Is the constitution dead?

DESPITE opinion polls predicting a 'Non' before the May 29 referendum on the EU Constitution, the decisive nature of the French rejection still surprised many political commentators.

EP deputies campaigned hard for a 'YES' vote.
photo: TASR

DESPITE opinion polls predicting a 'Non' before the May 29 referendum on the EU Constitution, the decisive nature of the French rejection still surprised many political commentators.

Conventional wisdom before the referendum had suggested that the higher the turnout, the better the chances it would pass. Therefore, the fact that almost 70 percent of eligible voters took part is what makes the victory for the opposition to the EU Constitution all the more remarkable.

In order to understand and interpret the result, though, we first need more analysis of voting patterns across France and its various social groups.

French public debate leading up to the referendum focussed largely on issues that had at best very little direct, or even indirect, bearing on the EU Constitution's contents and possible implications, leaving many French voters still asking the underlying question about both the political and geographic limits of EU governance.

Therefore, understanding French concerns and fears may in some respects help us learn more about broadly shifting public attitudes vis-a-vis the Union. Although preliminary results indicated a somewhat predictable gap between French city voters (in favour) and voters from the countryside (against), a more intriguing gap emerged between the older generation (more people voting in favour of the Constitution) and younger voters (many rejecting the constitutional treaty). This suggests that a detailed examination of the results might not only provide a good lesson for France and offer a remedy out of the current crisis within the Fifth Republic, but address matters that concern all EU member states.

Most tangibly, of course, it would address that fact that the constitutional treaty seems both legally and politically dead in its current form. Successful ratification by all 25 member states was an essential condition. That's why, and especially after Sunday, the term 'constitutional treaty' rather than 'EU Constitution' seems more pertinent. Can any remains of the treaty be saved? Two possible scenarios come to mind.

First, and more realistically, I think the parts of the treaty that are a matter of some broad consensus among the EU member states and already under construction, such as the establishment of the EU's External Action Service, might be salvaged through a political agreement at the highest level, as they do not require a change in the founding treaties. However, the most far-reaching and controversial parts of the EU Constitution, such as the new definition of qualified majority voting or the establishment of a permanent President of the European Council, are extremely unlikely to come into effect.

This plain conclusion would appear to be: let's forget about fundamental institutional and political changes within the EU-25, at least until a different generation of political leaders comes around. For now, we shall have to linger on with what we have managed to agree on thus far.

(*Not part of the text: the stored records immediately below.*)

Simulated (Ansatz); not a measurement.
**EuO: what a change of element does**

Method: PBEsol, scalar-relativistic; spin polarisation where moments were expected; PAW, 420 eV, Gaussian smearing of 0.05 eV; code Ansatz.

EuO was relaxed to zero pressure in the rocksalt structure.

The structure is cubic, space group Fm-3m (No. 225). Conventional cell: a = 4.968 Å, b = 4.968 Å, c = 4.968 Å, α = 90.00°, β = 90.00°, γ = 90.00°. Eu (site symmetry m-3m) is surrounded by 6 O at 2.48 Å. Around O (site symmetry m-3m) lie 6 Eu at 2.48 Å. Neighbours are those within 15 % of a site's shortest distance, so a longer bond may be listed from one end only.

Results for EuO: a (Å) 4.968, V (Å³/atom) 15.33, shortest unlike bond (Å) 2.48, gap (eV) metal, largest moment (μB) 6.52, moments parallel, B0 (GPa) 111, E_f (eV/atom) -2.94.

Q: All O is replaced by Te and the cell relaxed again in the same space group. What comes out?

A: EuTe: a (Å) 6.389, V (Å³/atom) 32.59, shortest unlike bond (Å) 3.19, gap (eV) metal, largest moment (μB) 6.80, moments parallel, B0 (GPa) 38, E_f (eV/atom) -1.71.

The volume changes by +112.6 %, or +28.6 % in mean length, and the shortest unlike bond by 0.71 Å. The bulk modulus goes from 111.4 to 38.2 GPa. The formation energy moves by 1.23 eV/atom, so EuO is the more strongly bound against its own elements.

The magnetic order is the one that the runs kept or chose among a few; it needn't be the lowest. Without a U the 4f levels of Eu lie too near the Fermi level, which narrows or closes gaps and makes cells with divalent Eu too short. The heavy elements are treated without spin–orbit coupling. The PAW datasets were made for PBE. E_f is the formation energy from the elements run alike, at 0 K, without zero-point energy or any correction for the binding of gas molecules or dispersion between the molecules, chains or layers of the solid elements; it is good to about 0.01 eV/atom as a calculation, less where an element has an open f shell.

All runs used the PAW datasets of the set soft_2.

The second scenario that has been suggested by many EU leaders boils down to continuing with the ratification process in all those countries that have yet to vote on the constitutional treaty. Frankly, I do not see this as a viable option. How can the leaders of other EU member states motivate their voters when the significance of any future referendum is highly questionable? What would the practical consequence of a Dutch, Czech or English person voting 'Yes' be after France's decisive 'No'?

The political elite faces the fundamental problem of having no clear incentives for the voters. Of course, all those countries, whose leaders had originally committed to a referendum, could suddenly decide to ratify in parliament and create pressure for France to come aboard. However, such a turn of plans would cast real doubt on the legitimacy of the whole process. In addition, and more importantly, it offers no way of resolving the key problem of the French "No".

Two ways - a new referendum or re-negotiation of the constitutional treaty - have been suggested as a way of overcoming the result of Sunday's vote. I do not think that either one offers light at the end of the tunnel. First, taking into account the tradition of French democracy, another referendum on the same issue and the same question is very hard to imagine, even if France's political landscape changed and President Chirac's government were replaced. Therefore, most French analysts and politicians rule out the chance of a new vote.

Second, any future re-opening of treaty negotiations hardly guarantees a new agreement. On the contrary, given the difficulties with achieving consensus on the current text, I believe that any new talks on the EU Constitution would most likely produce more mess and not a single, mutually agreeable outcome.

After all, major French concerns over the EU Constitution had to do with the state of domestic politics and a belated debate on the effects of EU enlargement, combined with fears of starting EU entry talks with Turkey, and a rather peculiar interpretation of the constitutional treaty as a springboard for implementing a neo-liberal economic and social agenda within the EU.

That last point seems particularly strange because the text of the EU Constitution is politically fairly neutral and principally offers a framework for making and implementing concrete policies by EU institutions in the future.

In conclusion, there is no ready answer to the questions of what and how the EU member states ought to re-negotiate in order to satisfy France's objections.

We must go back to the drawing board, but the chalk is likely to stay untouched for some time. Instead, the Union will face a period of tough consolidation with many protracted negotiations.

(The author heads the European Integration Program at the Research Center of the Slovak Foreign Policy Association)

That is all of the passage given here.